So this is our boost pressure being measured in kPa. So you can see that initially as soon as the driver goes through to full throttle, that's about where he's got to that there, and we come up, the engine RPM is still rising. We come up to about 6000 RPM and you can see we've only got 120 kPa there of manifold pressure. Now this is absolute, so 100 kPa is atmospheric pressure, this means we've only got 20 kPa of positive boost pressure. So for those who like to work in psi, around about three psi of boost pressure or a little bit less.

So absolutely nothing. Now if we had continued to just sit on a rev limiter there at 7300 RPM and full throttle, we probably wouldn't have ended up with a huge amount more boost than that, we might've settled at maybe five to 10 psi of boost, maybe a little bit less than that actually but certainly not enough to actually get the car to launch. So what we employ here is a launch control strategy where we retard the ignition timing quite dramatically. So our last group that's visible here is our ignition advance and that's what we can see in red. Now we can see that when the driver goes to full throttle, initially with our 120 kPa of inlet manifold pressure, we've got around about 6.8, seven degrees of ignition advance.

The white reference line that we have in this graph here is zero degrees of ignition advance. And what we can see is that our ignition advance actually retards. So it's occurring after top dead centre. So this is the key point. What we're doing is using a rev limiter that consists of an ignition cut limit, so the ECU is randomly cutting spark to individual cylinders in order to maintain our fixed launch rev limit of 7300 RPM.

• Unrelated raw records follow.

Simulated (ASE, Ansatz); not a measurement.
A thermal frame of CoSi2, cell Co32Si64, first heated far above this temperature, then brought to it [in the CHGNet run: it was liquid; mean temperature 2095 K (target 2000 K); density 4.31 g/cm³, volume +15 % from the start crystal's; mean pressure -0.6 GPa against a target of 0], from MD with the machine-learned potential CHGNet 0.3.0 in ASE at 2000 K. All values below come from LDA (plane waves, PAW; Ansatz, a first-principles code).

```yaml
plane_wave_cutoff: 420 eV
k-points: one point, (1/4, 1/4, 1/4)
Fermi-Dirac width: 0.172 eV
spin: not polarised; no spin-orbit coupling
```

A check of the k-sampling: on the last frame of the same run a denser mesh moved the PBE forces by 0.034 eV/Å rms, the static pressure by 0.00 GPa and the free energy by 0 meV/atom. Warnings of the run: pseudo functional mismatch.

So in conjunction with this, what we're ending up doing is the ECU is passing, or the engine is passing, cylinders full of unburned fuel and air out into the exhaust manifold and this is one of the key aspects of the rolling launch control strategy, or any launch control strategy with a turbocharged car. A combination of that combined with also massively retarding the ignition timing, so at its peak here, we can see our ignition timing's retarded to 8.5 degrees after TDC. What this does is it continues the combustion process on the cylinders where the spark is still present, far later into the engine cycle, and this has the benefit of then creating a burn that continues with the unburned fuel and air passing through into the exhaust manifold. This provides energy directly to the turbocharger. So it's sort of like a rally style anti lag, only this time it's happening when the driver is at wide open throttle.

So we can see that we end up with the driver reaching around about 220, to 240 kPa. So around about 1.4 bar, around about 20 psi of positive boost pressure, which for this combination is about the amount of boost pressure that we could maintain or could actually launch the car and get a really good standing start from. Now what we can see though as well, is that once the boost actually comes up and stabilises, it does move around a little bit in this point. But it is relatively stable and what we're actually doing here, hopefully you can see here, we're actually manipulating now both the boost control, which you can't see in these graphs, as well as the ignition advance or retard in order to control the boost pressure. So if we continue to use a large amount of ignition retard, what we're ending up doing is providing more and more energy to the turbocharger to help spool it.

And this will continue with the boost pressure climbing. Obviously that's not what we want to do. So once we get to the boost pressure we want, we start adding timing back in. So we reduce the amount of retard that the ECU is applying, and by manipulating these parameters, we can quite accurately control the amount of boost pressure we've got. And of course for anyone wanting to get fast and consistent standing starts, it really is an essential aspect to make sure that you control the amount of power that the engine has on the line.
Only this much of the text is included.